Shallow Features Guide Unsupervised Domain Adaptation for Semantic Segmentation at Class Boundaries
This work addresses the challenge of obtaining sharp segmentation masks in unsupervised domain adaptation for semantic segmentation, which is important for applications like autonomous driving, but it appears incremental as it builds on existing adaptation frameworks.
The paper tackles the problem of domain shift in semantic segmentation, particularly at class boundaries, by introducing a low-level adaptation strategy and a data augmentation method for self-training, resulting in improved sharpness of segmentation masks.
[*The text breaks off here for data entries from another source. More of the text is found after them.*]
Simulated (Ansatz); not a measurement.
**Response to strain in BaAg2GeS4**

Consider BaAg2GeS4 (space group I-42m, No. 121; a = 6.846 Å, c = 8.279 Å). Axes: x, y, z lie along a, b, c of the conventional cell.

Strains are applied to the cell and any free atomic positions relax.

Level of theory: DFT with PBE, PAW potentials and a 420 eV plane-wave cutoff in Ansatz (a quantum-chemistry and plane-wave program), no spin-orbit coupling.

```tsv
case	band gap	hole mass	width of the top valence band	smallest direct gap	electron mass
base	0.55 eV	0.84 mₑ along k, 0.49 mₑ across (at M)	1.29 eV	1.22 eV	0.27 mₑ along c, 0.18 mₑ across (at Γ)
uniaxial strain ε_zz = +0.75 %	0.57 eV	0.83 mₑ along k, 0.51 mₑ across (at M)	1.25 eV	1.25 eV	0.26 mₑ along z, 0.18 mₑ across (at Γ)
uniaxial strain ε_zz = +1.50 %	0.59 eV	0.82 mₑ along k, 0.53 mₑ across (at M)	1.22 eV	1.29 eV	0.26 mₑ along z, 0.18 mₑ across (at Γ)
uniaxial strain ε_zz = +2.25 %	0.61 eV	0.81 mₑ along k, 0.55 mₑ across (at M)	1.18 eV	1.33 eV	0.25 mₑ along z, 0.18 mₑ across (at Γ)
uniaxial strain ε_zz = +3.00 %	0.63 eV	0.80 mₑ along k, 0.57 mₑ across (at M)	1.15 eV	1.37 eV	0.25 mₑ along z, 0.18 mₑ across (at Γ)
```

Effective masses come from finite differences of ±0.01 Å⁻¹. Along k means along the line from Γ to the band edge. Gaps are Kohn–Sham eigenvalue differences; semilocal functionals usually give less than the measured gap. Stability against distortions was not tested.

Although deep neural networks have achieved remarkable results for the task of semantic segmentation, they usually fail to generalize towards new domains, especially when performing synthetic-to-real adaptation. Such domain shift is particularly noticeable along class boundaries, invalidating one of the main goals of semantic segmentation that consists in obtaining sharp segmentation masks. In this work, we specifically address this core problem in the context of Unsupervised Domain Adaptation and present a novel low-level adaptation strategy that allows us to obtain sharp predictions. Moreover, inspired by recent self-training techniques, we introduce an effective data augmentation that alleviates the noise typically present at semantic boundaries when employing pseudo-labels for self-training. Our contributions can be easily integrated into other popular adaptation frameworks, and extensive experiments show that they effectively improve performance along class boundaries.